It was in no way to the advantage of the economy to teach me maths – the economy gains more from me when I play to my strengths in the humanities, for example – but it was of considerable advantage to my development as a human being. My resilience, my determination and my empathy are largely products of being bad at maths. If children are never made to do things at which they do not excel, they will grow up under the false impression that they are bad at nothing. The longer this illusion lasts, the more painful it is when it’s inevitably shattered.
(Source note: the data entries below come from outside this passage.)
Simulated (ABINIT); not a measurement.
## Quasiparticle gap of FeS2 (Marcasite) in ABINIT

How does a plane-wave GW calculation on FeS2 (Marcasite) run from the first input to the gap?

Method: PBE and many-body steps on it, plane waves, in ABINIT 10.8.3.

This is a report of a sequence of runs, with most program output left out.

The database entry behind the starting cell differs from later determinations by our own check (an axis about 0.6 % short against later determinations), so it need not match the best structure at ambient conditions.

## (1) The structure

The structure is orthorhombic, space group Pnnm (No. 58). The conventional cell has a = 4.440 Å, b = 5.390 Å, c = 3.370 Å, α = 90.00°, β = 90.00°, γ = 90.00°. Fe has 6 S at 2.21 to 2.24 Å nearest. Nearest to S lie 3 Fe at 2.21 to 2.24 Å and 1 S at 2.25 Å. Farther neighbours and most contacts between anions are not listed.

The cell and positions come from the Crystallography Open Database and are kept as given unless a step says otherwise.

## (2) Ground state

More authoritarian societies, such as China, will impose a challenging curriculum from above, telling their students to deal with it. Their children may be more anxious, but they will be more resilient and better equipped to deal with the real world. Meanwhile, British children slide further and further into a fantasy world which will diminish their ability to deal with reality, which is often unsympathetic to their anxieties. The truly ambitious ones will still choose to do hard things, as they always have – usually in fee-paying schools, in the case of Britain – while the rest fall behind and take the future of the nation with them.
It is possible that in an age where technology can count and calculate for us, the utility of teaching the times tables in schools is marginal. But as artificial intelligence advances, we are ever more under a duty to train and develop ourselves – not for our utility to the economy, which may one day very well run itself, but for our fulfilment as human beings, and to be useful to ourselves and other people.